I was reviewing a sales situation with a client earlier today.  The sales person had done a fantastic job in managing the sales process.  He had dealt with all the stakeholders, the competitors had presented their case, the advantages for my customer were compelling.  Everyone was recommending my client’s solution.  Everything was in the hands of the decision-maker—and it’s been that way for a month.

The decision-maker just isn’t making a decision.  We’ve looked at all the issues–the business case is very strong–so good that every week the decision is deferred, the customer continues to lose a lot of money—so there is a clear financial/business incentive to make a decision.  All the implementation risks, all the gotcha’s have been addressed–both by my client and by the competition.

My client has checked with the decision-maker’s management—the ball—the decision is clearly with the decision-maker.  Yet a decision isn’t being made.  The sales person has asked, “Is there anything else you need to understand, are there any issues we need to address.”  Usually the response is about detailed questions about the capability–more “how will this work,” or validating what has already been communicated, but none of it having to do with making a selection.  All the change and change management issues/fears have been addressed–there is nothing more.

This case is actually not very unusual.  Some people have great difficulty making a decision.  They may be very analytic or risk averse–always looking for more data on which to make a decision, and never comfortable that they have enough.  They are looking to eliminate all uncertainty and risk, making the perfect decision.  There is never enough data to present—they are always worried they have missed something—there is always just one more thing–they don’t know what it is, but they fear they have missed something.
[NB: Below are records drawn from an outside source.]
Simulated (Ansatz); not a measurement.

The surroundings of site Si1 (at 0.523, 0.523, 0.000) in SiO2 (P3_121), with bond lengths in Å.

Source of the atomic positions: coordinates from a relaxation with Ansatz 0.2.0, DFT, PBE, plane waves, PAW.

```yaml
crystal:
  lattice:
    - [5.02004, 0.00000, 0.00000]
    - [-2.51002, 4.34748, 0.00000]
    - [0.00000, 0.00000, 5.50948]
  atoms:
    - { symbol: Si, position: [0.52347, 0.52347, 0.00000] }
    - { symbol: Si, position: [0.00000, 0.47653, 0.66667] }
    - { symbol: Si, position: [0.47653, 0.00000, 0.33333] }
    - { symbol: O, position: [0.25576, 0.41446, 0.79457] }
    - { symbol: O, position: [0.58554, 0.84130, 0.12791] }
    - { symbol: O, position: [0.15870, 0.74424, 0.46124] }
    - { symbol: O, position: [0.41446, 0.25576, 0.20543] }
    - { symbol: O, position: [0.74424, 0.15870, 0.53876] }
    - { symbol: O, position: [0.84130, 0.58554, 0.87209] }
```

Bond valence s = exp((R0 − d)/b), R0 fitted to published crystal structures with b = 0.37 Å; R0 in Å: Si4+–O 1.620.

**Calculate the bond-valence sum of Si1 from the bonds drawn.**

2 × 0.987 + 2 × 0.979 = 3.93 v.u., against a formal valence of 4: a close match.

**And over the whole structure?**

Some people have difficulty making decisions because they may make someone unhappy.  In building consensus with their buying team compromises have been made.  Some people may not be as “happy” as others.  Some decision-makers are uncomfortable about this.  They may even be uncomfortable making a selection of vendors–having to tell someone “no.”

We’ve reached a point–all the selling is over–there is nothing more to do, there is no more information, no adjustments of the offer or pricing, nothing more we–or the competition to say.  Sometimes it gets to the customer just has to decide–but they can’t.

This is one of the most difficult situations for sales people to deal with.  We keep looking for more–because the customer seems to be looking for more, when in reality there is nothing more that can be provided.  Too often, when we face this situation–we keep looking for more, we keep trying to persuade, we keep trying to offer more proofs. This just feeds their insecurity and doesn’t move them to making a decision.

Ideally, in the selling process, a compelling event or deadline by which a decision must be made forces the decision.  This is the best case–it’s why as sales people, very early in the process we need to help the customer establish an immovable deadline.

However, as clever as we may be, it’s just not possible to do that.  People can continue living in great “pain,” foregoing opportunities to improve or save–simply because they are afraid to decide.

At this point, it’s probably best to have a heart to heart with the decision-maker–not about the superiority of our solution, the value they will get–they already know that.  The discussion has to be about the decision itself.  Sometimes it’s a matter of acknowledging their fear and uncertainty.  We may need to reassure them in some way.  Sometimes, it’s helping them understand where they are in the process–getting them to see they are at the end–there is nothing more that can be said or done, there are no unresolved issues, that the only thing left to be done is making a decision.

At some point, all the selling is over, and you just have to tell the customer, “You have to decide, there is nothing more that we can do.”



  1. It is important t understand what is your clients decision making process both personally & corporately. Without that understanding you could be talking to the wrong person

  2. Whenever I think there might be a risk that the customer is not going to make a decision on the meeting I usually start the meeting with comitting the customer to the decision making proces by saying: “At this meeting I am going to provide you with all the infomations you will need in order to make a decision – when I have done that it will be alright for you to actually make the decision – don’t you think?”. That intro has helped me on a lot of meetings where I did not expect the customer to make the decision on the meeting.

    • Martin, thanks for joining the discussion. It’s important to be validating where you are and moving the customer through their buying process with each meeting. Your approach is a great way of gaining customer agreement and moving things forward. Thanks for taking the time to comment.